We utilize splunk to forward log files written out by PM2 (a node.js process manager) to our Splunk indexers. PM2 has its own logrotate features, and creates backup log files when it reaches its settings. These log files are also in the same folder, and we are indexing *.log. We DO want this data to be evaluated, because there may be a time that the forwarders are down and we don't want to miss anything that may have been logged.
Example:
prog.log
prog_2018-01-03.log
prog_2018-01-02.log
prog_2018-01-01.log
In the above scenario, how do we keep things that have been indexed in prog.log from becoming indexed when the file is written out as prog_date.log? Keeping in mind that we do want to ensure we dont miss any entries for outages, and want to continue to process the dated logs as a backup.
We just upgraded to splunkforwarder 7.0.4, since we were under the impression it would assist with this, but we are still seeing the same results.
Generally Splunk should not ingest a file's content which is renamed, if it has already read it, but it does when you use crcSalt =<SOURCE>
in inputs.conf stanza. Could you share full stanza from inputs.conf of your forwarder using which your file is being monitored?
Yeah, I've got that, but I'd added it for another reason. Here's the stanza in question:
[monitor:///var/log/mservices/]
sourcetype = microservices_log
index = mservices
disabled = false
blacklist = .(bz2|gz)$
crcSalt = < source >
Is there something else i could use for the crcSalt that would alleviate this issue?
What was the reason you added crcSalt?
IT was done many months ago by a member of my team who is no longer here. I think it was to prevent double indexing within the main log file itself, if Im not mistaken.
The official usage/description of crcSalt=<SOURCE>
is this.
The crcSalt attribute, when set to <SOURCE>, ensures that each file has a unique CRC. The effect of this setting is that Splunk Enterprise assumes that each path name contains unique content.

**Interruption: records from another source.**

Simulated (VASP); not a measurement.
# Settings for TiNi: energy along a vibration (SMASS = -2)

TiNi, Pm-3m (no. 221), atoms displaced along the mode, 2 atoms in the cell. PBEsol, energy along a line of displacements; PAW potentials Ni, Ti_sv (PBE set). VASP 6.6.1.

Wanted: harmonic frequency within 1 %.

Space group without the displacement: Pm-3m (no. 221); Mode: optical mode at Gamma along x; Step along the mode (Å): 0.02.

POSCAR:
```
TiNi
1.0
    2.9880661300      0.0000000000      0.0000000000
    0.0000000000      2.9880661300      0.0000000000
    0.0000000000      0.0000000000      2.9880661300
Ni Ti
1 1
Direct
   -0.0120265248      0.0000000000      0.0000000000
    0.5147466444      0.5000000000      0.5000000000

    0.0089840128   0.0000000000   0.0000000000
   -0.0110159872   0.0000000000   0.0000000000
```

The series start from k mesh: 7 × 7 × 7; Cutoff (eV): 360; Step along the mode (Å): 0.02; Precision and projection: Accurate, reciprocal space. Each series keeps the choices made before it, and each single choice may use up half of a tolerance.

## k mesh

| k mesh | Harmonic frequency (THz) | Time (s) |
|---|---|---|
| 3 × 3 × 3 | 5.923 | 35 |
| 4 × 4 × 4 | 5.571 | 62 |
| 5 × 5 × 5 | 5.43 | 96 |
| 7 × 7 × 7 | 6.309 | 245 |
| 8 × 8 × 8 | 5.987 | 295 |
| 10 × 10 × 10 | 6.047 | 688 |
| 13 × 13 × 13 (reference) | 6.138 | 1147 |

So when your monitoring stanza, because of wildcard, includes both regular logs and rolled logs, you shouldn't be using crcSalt=<SOURCE>
. Does your file contains some sort of headers, as the first few lines of your file?
No, no headers. Just log lines. When thinking on this more, there may have been some lines being split or something similar that caused us to add the crcsalt. I read the definition and have already removed the crcsalt line, so now i just need to wait a day or two and see if some other weird issue raises its head.
I appreciate the assistance, and hope that this solves everything.